In several settings, an eavesdropping adversary can learn sensitive information just from the memory access patterns in a computer/network. An access pattern is defined as a sequence $[A_1, A_2, \ldots ]$ of memory addresses that a user/client wants to access in the exact order in which they appear in the list.

Consider the scenario where a client wants to access a large collection of files in the cloud, which are stored in a distributed manner across many computers, and the files are organized by topic in this cluster of computers. The router or Internet Service Provider will be able to see the IP addresses in every request and may be able to deduce sensitive information regarding the program being executed by the client. Analogously, consider the scenario where a malicious program/device has access to the bus connecting the CPU and RAM in a computer and can see the memory locations being accessed by the CPU. Even in this case, sensitive information about the program being executed on the CPU can be leaked to the malicious third party observing the memory access patterns. The solution to this problem that we discuss in this article is called Oblivious RAM or ORAM. Oblivious here means that the specific sequence of memory locations accessed during the execution of the program is independent of the program. Such obfuscation must necessarily have a price in terms of time and space complexity, but what does that cost? How much slowdown must the program incur to hide the access patterns? Moreover, does such a model of computation even exist?
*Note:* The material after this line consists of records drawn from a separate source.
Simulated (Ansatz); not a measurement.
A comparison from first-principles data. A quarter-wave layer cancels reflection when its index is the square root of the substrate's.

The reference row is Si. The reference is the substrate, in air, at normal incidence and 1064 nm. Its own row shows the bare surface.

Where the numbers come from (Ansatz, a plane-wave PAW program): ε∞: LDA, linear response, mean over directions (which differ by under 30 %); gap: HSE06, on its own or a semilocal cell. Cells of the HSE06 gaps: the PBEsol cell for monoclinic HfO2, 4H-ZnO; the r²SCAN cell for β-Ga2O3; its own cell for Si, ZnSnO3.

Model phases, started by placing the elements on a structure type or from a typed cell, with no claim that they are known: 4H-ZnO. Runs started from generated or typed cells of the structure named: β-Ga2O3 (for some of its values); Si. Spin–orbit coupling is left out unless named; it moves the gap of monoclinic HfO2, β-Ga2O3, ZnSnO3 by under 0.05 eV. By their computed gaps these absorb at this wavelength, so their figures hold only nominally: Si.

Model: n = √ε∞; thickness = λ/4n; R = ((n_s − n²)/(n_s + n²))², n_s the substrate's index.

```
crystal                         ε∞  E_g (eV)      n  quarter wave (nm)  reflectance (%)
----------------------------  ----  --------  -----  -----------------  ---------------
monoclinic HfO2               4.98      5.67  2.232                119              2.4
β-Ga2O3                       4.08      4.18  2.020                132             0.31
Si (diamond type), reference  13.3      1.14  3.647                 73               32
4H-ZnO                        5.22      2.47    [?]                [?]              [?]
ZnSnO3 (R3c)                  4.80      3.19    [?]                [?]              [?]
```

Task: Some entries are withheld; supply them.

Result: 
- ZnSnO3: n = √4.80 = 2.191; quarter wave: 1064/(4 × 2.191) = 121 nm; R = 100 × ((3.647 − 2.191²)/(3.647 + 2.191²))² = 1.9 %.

The seminal paper in this field was published by Ostrovsky where he constructed an Oblivious RAM computer. In this article, we’ll see his construction in detail and the Square-Root solution.

Square-Root Solution

The problem is formulated as follows: There is a client/CPU (with access to a PRF, call it F) that wants to obliviously execute a program and access servers/RAM during the course of its execution. The goal is to run the program in a way that the access pattern is independent of the input for any two inputs of the same size.

To see that constructing an ORAM is possible, consider the situation where the CPU scans the whole memory for every instruction in the program. This is clearly an oblivious protocol since the access pattern is independent of the input. However, this protocol is also likely to be very slow and infeasible. The square-root solution is a significant improvement over this model and we will see its construction now.

Suppose we know the amount of memory required by the program in advance, call it $N$. Henceforth, the term ‘virtual memory address’ will mean an address in the RAM. The construction can be broken down into 3 parts: Setup, Read Protocol, and the Write Protocol.

Setup. In this step, the CPU generates two keys $K_1$ and $K_2$. The first key is used to encrypt the data on the RAM and the second key is used to generate the tags for every memory location.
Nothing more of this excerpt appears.